NEW YORK -- Fair warning: In the next few weeks you may sense tremors rippling from Manhattan's West 57th Street. A seismic shift is due at "60 Minutes" headquarters as Don Hewitt, who created that pioneering newsmagazine 36 years ago and has run it since, steps aside. "I thought he'd never leave," jokes Mike Wallace, a "60 Minutes" correspondent since CBS brought the show to the air Sept. 24, 1968.
Hewitt isn't exiting the premises. But at 81 he has consented, however reluctantly, to leave the job he tailored for himself.
After passing the baton to current "60 Minutes II" executive producer Jeff Fager, Hewitt will assume a newly fashioned position whose duties, if any, are yet to be determined. "I'm gonna be downstairs: executive producer of CBS News," says Hewitt, holding forth in his ninth-floor corner office -- a gallery of awards, curios, and photos of him with a half-century's worth of giants.
Just what does "executive producer of CBS News" mean? Maybe whatever Hewitt makes of it: Nothing says he won't get another brainstorm and run with it for the next 36 years.
In the meantime, he says, the CBS bosses "are gonna give me a big party. They're gonna do an hour broadcast on me," which airs Tuesday at 9 p.m. (locally, it's on Channel 4). "All of which I would've traded to just stay here. They're making a change in a broadcast that doesn't need any change.
"But I'm not gonna argue with 'em," he says, his grin radiating scrappiness, charm, and wonderment at being such a lucky guy.
"I'm gonna take all this down there," he says and gestures toward the eighth floor, "and sit with my souvenirs and contemplate maybe the best life that any guy who ever chose journalism as a profession ever led."
Some life! A kid from New Rochelle, N.Y., Hewitt busted into CBS News in 1948 -- when radio still reigned -- and jumped right into inventing TV journalism. He is credited with using TV's first cue cards, and with the idea of superimposing titles over TV images (he used a menu board with rearrangable letters he got from a nearby diner). Along with reminiscences by his "60 Minutes" correspondents (Wallace will be joined by Morley Safer, Ed Bradley, Steve Kroft, and Lesley Stahl) and a tribute by Andy Rooney, "Tell Me a Story: The Man Who Made `60 Minutes' " includes archival glimpses of Hewitt through the ages. Hewitt was 45, a bored CBS News documentary producer, when he had the idea for "60 Minutes," which he saw as a TV version of Life magazine's weekly words-and-photos recipe.

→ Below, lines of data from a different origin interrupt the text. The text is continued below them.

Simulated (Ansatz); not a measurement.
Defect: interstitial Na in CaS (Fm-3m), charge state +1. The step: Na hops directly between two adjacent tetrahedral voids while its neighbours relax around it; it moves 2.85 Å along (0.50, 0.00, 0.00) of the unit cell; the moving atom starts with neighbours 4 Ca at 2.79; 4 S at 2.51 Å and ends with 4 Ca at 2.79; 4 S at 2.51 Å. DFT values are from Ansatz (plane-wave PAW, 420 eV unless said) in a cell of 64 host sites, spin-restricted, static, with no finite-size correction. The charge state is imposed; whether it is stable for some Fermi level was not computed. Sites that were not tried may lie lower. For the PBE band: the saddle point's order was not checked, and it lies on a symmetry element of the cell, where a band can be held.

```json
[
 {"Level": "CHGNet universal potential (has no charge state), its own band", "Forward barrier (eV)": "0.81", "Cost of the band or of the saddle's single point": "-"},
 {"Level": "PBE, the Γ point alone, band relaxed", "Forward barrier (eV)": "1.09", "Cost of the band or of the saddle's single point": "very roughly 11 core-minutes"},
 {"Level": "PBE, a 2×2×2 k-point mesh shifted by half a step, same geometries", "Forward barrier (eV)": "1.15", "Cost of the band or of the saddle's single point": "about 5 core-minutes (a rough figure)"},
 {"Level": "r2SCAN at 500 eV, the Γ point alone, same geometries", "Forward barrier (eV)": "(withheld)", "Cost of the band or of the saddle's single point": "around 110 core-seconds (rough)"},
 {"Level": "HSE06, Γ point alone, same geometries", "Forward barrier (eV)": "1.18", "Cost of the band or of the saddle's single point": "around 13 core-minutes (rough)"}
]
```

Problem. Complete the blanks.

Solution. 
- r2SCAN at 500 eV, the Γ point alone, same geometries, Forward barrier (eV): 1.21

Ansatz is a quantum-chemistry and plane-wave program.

Hewitt fused crackerjack storytelling with journalistic rigor to create a lasting (eventually overcrowded) genre, the TV newsmagazine. And when "60 Minutes" caught fire in the ratings, he realized he had done something else: Without meaning to, he had transformed TV news from a loss leader into a cash cow. Once it settled into its 7 p.m. Sunday slot, in 1975, "60 Minutes" became a Top 20 prime-time series; a year later, it cracked the Top 10 and stayed there for the next 13 seasons. Five times it ended up No. 1. (It currently ranks a robust 17th.) " `60 Minutes' has been the happiest shop imaginable," says Wallace, 86, who only recently reduced his workload, "because everybody was caught up in something they believed in. And it was Hewitt, with his enthusiasm and hard work and knowledge of how to put a piece together, who made it work."